But his excitement at seeing the work, "Landscape With Horses," a possible study for a 1911 painting by the German Expressionist Franz Marc, was tempered by one fact he called "irrefutable": The 1938 law that allowed the Nazis to seize it - and thousands of other Modernist artworks deemed "degenerate" because Hitler viewed them as un-German or Jewish in nature - remains on the books to this day.
The German authorities say they believe that 380 works confiscated from German public museums under the Nazi-era law may be among the more than 1,200 paintings, lithographs and drawings found stashed away in the apartment of Cornelius Gurlitt, the reclusive 80-year-old son of a Nazi-era art dealer.

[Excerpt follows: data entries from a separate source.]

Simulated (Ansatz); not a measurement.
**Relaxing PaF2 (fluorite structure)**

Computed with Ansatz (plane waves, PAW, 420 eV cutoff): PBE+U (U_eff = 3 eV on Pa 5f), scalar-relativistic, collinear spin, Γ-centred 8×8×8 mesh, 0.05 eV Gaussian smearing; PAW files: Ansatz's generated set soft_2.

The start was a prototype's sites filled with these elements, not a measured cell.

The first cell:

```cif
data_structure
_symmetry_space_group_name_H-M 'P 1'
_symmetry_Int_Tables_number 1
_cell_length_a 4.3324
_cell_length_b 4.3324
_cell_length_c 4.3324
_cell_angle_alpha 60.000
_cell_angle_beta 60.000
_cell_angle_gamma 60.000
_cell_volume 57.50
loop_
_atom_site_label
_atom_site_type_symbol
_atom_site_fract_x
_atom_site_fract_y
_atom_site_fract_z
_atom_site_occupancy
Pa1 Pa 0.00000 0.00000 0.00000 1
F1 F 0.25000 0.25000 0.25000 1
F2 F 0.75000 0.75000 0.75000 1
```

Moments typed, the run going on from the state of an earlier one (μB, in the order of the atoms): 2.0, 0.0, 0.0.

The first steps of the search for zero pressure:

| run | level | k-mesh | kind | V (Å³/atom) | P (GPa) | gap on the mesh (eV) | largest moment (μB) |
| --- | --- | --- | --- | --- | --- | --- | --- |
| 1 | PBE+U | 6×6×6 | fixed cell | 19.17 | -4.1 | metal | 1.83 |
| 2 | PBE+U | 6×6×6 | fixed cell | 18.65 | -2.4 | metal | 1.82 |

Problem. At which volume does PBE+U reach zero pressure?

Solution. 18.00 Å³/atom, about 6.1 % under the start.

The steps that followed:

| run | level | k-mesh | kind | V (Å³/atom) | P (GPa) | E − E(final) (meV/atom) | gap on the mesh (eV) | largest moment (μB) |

Wolfgang Buche, curator of the Moritzburg museum, which once had one of the most impressive collections in Germany. "Landscape With Horses", below, by Franz Marc was among a vast trove of art recently uncovered in Munich. Gordon Welters for The New York Times |
The law's existence renders slim the likelihood that Mr. Buche's museum or dozens of others in Germany can reclaim their works, German legal experts and museum and government officials say. And that law is likely to remain in place.
The Nazis sold thousands of the works on the open art market to fill wartime coffers. Repeal or reform of the 1938 law could unravel an intricate web of art deals involving such works that have been negotiated around the world since, something that even many museum curators like Mr. Buche are loath to consider.
Despite the lengths Germany has gone to to repair the moral and material damage done during World War II, for decades the restitution of confiscated art was not a topic of discussion or action here. No German government has sought to repeal the Nazi law.
"The legal situation is relatively obvious and clear," said Mr. Buche, who oversees the collection at the Moritzburg Foundation in Halle. "With art taken from Jewish collectors, there are sometimes legal or at least moral circumstances under which they can seek to have their works restituted. We can only seek to buy them back."
Indeed, those works confiscated from public German museums stand in a separate category from works seized or sold under extreme duress by private Jewish collectors, whose heirs may still have legal claims to the art.
But for museums like Mr. Buche's, the legal path is far knottier. What is more, if Mr. Gurlitt can prove he legally inherited the works - and the statute of limitations on any wrongdoing may long ago have run out - they could well remain his, unless a deal with the government can be reached.
While the German authorities have come under criticism for their handling of the Gurlitt case - in particular, keeping the discovery of the art secret for almost two years - questions have been raised about whether they had the right to seize Mr. Gurlitt's entire collection. He has not been charged with any crime.
The state prosecutor in Augsburg, Bavaria, where the case is being handled, recently said he would urge the task force appointed to clarify the provenance of the collection to tell him quickly which works are irrefutably Mr. Gurlitt's, so that they can be returned. Mr. Gurlitt has made clear he wants them back.
Mr. Buche, the curator, would like his pictures back, too. Yet, in his three decades at the Moritzburg museum, he has been able to celebrate the return of just 16 prewar items, a tenth of a collection that once ranked among the most impressive in the country.
Some of the museum's prewar works now hang in the Museum of Modern Art in New York after having been traded on the open market like many so-called degenerate works once confiscated by the Nazis.
The Kunsthalle Mannheim lost its Modernist collection, some 800 works, to the Nazis, including Ernst-Ludwig Kirchner's "Melancholy Girl," which was found in the Gurlitt collection.
Ulrike Lorenz, director of the Kunsthalle Mannheim, would like to see the painting hanging in Mannheim again and says she is determined to press the museum's claims.
Such claims could proliferate once the works, probably hundreds, seized from museums and found in the Gurlitt collection are more widely known. But some warn of the far-reaching implications of nullifying the 1938 law.
"If that law were to be nullified, then all the transactions would have to be annulled," said Sabine Rudolph, a lawyer who specializes in the restitution of art confiscated from Jews. "If one museum that recognizes a work in the Gurlitt collection insists, 'I want that back,' they may suddenly realize they have several works that previously belonged to other museums that they would then have to return."